Posted by: steve at Oct 24, 2008 12:36:43 PM

"A spike in borrowing also means a spike in lending from the banks."

Not necessarily.

Posted by: meter at Oct 24, 2008 12:41:04 PM

look at this another way: people know that if they pay off certain loans -- HELOC, credit card, whatever -- the bank is going to reduce their available credit. so, once they run up the debt, people aren't paying off things they normally would. looks like more borrowing, potential sign of health, actually a sign of sickness (because of burden on banks, you also have people paying big interest where they wouldn't normally)? that is, the loans presage hoarding of cash by the loanees, outflow of money from banks, etc.?

Posted by: dj superflat at Oct 24, 2008 12:59:49 PM

look at this another way: people know that if they pay off certain loans -- HELOC, credit card, whatever -- the bank is going to reduce their available credit. so, once they run up the debt, people aren't paying off things they normally would. looks like more borrowing, potential sign of health, actually a sign of sickness (because of burden on banks, you also have people paying big interest where they wouldn't normally)? that is, the loans presage hoarding of cash by the loanees, outflow of money from banks, etc.?

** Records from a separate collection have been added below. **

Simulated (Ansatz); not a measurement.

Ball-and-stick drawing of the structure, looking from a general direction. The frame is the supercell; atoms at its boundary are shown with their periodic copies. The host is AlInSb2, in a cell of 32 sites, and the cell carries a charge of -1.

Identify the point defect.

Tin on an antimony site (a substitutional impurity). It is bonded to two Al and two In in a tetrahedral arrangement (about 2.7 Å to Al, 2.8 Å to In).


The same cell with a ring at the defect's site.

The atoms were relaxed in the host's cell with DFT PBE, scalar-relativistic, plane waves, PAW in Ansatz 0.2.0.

Posted by: dj superflat at Oct 24, 2008 1:01:12 PM

One of the things to keep in mind about all this is that bank loans are generally a lagging, not a leading indicator. As a matter of fact, real banks loans are one of the components of the lagging index.

Second, there has been a major trend in recent years for bank lending to decline in importance as firms became able to directly tap credit markets.

These two factors should be considered in evaluating what the recent bank lending data implies. It is obvious that firms are drawing on existing credit lines because their other sources of credit has been cut off or they are afraid it will be . Without making some estimate of how big an item this is it is just plain impossible to really tell what the recent growth in bank credit implies.

Early next month when we get the flow of funds data we should be able to resolve some of these unknowns.

Finally, the fact that Goldman and other have suddenly become banks may be distortion the data. Why isn't anyone that collects the data being asked about this. Could it be that too many people of all political persuasions are afraid to find out the true facts?

Posted by: spencer at Oct 24, 2008 1:25:32 PM

One of the things to keep in mind about all this is that bank loans are generally a lagging, not a leading indicator. As a matter of fact, real banks loans are one of the components of the lagging index.

Second, there has been a major trend in recent years for bank lending to decline in importance as firms became able to directly tap credit markets.

These two factors should be considered in evaluating what the recent bank lending data implies. It is obvious that firms are drawing on existing credit lines because their other sources of credit has been cut off or they are afraid it will be . Without making some estimate of how big an item this is it is just plain impossible to really tell what the recent growth in bank credit implies.

Early next month when we get the flow of funds data we should be able to resolve some of these unknowns.

Finally, the fact that Goldman and other have suddenly become banks may be distortion the data. Why isn't anyone that collects the data being asked about this. Could it be that too many people of all political persuasions are afraid to find out the true facts?

Posted by: spencer at Oct 24, 2008 1:26:36 PM

GREAT PIECE!

HELOC is a decent example of a borrowing option, but I don't know where you find these in aggregate fed statistics.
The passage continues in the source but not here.